[Bioclusters] SGE and preemption

Ivo Grosse bioclusters@bioinformatics.org
Wed, 15 May 2002 15:16:40 -0400


Hi again,

this is a follow-up on my last SGE question (Subject: SGE and 
checkpointing).  I did some naive web search, and I think the feature 
we want is termed "preemption."  Is that correct?

http://www.supercluster.org/documentation/maui/8.4preemption.html

Maui is a scheduler that has that preemption feature, and I read that 
SGE can be combined with Maui.  Is that correct?

http://www.supercluster.org/documentation/maui/sgeintegration.html

Of course, if SGE (without Maui) could do preemption, that would be 
great.  Can it do that?  How?

Best regards, Ivo


+++


From: Ivo Grosse <grosse@cshl.org>
Organization: Cold Spring Harbor Laboratory
To: bioclusters@bioinformatics.org
Subject: [Bioclusters] SGE and checkpointing

Hi,

- does SGE support checkpointing?  How?

- if yes, is SGE capable of suspending low-priority jobs temporarily, 
when there are high priority jobs waiting in the queue?

Ivo


P.S.

I mean: in the standard implementation of SGE that we currently use, 
SGE is able to rearrange the jobs in the queue by priority.  That is, 
if you submit a low-priority job first, and I submit a high-priority 
second, and your job has not yet started, then my job will be executed 
first.  However, if your job has already started, then (in the 
implementation of SGE that we currently use) my job will have to wait 
till your job is done.  Can this be changed?
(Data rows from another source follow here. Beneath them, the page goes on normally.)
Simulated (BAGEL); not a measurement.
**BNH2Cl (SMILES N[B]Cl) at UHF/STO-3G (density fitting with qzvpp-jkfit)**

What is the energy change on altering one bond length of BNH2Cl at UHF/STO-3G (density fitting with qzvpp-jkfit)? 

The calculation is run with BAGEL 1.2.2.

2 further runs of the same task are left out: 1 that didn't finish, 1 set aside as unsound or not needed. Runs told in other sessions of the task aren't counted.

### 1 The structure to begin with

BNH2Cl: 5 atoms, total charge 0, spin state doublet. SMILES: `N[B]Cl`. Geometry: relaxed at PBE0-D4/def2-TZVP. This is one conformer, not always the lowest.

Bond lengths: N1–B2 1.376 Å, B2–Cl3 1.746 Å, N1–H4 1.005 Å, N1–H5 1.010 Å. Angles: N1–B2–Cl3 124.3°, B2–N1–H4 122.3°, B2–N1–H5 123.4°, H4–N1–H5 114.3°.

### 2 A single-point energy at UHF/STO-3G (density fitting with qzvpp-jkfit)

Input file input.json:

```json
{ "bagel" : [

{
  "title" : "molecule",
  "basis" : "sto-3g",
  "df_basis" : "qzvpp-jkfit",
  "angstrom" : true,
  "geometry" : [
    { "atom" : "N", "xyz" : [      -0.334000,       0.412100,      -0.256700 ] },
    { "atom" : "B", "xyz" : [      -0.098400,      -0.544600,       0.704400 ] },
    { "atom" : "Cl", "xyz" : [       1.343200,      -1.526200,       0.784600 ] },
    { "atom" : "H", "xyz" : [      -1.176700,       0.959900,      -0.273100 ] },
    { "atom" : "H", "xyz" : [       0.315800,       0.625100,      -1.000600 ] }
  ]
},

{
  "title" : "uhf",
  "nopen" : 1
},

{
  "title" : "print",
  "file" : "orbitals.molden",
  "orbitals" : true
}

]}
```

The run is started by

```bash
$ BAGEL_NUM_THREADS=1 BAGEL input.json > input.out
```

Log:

We would like to have the following solution:

User X submits 80 low-priority jobs, and each of them will run for 2 
weeks.  Since the queue is currently empty, all of the jobs get 
started.  Now user Y wants to submit just one high-priority job, which 
will run for only 1 day.  Unfortunately, in the current implementation 
of SGE, the job of user Y would have to wait for 2 weeks.  What we 
would like is that one of the low-priority jobs of X gets temporarily 
suspended, the high-priority job of user Y gets started, and after the 
job of Y is finished, the suspended job of user X is continued.  Is 
that possible?  How?